Machinbird

Ok, lets follow that line of thought a bit further. The nose starts to tuck as trim limits are reached (because of the shifting center of pressure on the wing as you go transonic) and the nose starts to fall, altitude starts to unwind quickly and the crew reacts by reducing power and deploying speed brakes. Assuming they are successful in arresting the plunge, what is the next thing they would encounter? It would be a transonic pitch up as they decelerate (caused by the center of pressure moving back to its normal subsonic positon) as all the nose up trim makes itself felt. Say the aircraft bottomed at FL 250 while pulling maximum permitted g, and just below M Crit. In an F-4 for example, this type of transition to subsonic could cause a 50% 'g' overshoot because it happens very quickly. Can the Airbus G protection mitigate this 'g' spike quickly enough to keep the wings from breaking (while in alternate law and with an aft cg)?

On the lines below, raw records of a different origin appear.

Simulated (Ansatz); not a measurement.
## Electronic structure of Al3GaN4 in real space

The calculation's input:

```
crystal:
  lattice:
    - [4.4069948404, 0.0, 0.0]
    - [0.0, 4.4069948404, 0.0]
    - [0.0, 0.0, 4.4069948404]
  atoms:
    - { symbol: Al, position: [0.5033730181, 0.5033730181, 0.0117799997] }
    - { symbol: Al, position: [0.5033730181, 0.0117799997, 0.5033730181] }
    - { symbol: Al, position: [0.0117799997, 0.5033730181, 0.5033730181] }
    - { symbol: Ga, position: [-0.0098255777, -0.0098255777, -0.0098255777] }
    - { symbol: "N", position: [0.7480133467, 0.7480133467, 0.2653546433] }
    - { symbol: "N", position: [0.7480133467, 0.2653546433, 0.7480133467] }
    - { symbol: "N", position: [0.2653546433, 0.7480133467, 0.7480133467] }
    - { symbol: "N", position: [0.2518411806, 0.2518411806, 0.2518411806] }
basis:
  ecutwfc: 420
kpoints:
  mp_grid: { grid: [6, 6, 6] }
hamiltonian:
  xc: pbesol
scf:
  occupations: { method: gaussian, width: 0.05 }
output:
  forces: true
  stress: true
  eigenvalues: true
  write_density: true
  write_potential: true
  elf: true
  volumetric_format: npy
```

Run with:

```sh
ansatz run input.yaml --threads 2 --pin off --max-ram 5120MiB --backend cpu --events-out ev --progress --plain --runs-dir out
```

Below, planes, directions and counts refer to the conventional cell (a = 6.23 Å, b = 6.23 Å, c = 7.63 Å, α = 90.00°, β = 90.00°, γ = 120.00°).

Would the wings stay on? I don't know since I don't have enough aircraft data, but if the wings did stay on, then you would probably soon find the nose pretty high in the air since the crew would be unlikely to have the presence of mind to drop a wing. Then you could get into a deep stall very quickly. But, can the critical Mach recovery even be made in alternate law?
On the face of it, the foregoing scenario doesn't pass the Occam's razor test.http://en.wikipedia.org/wiki/Occam%27s_razor Why not a simple deceleration into a stall with heavy turbulence and a cockpit full of warning lights as a distraction? It seems to fit the event time line better.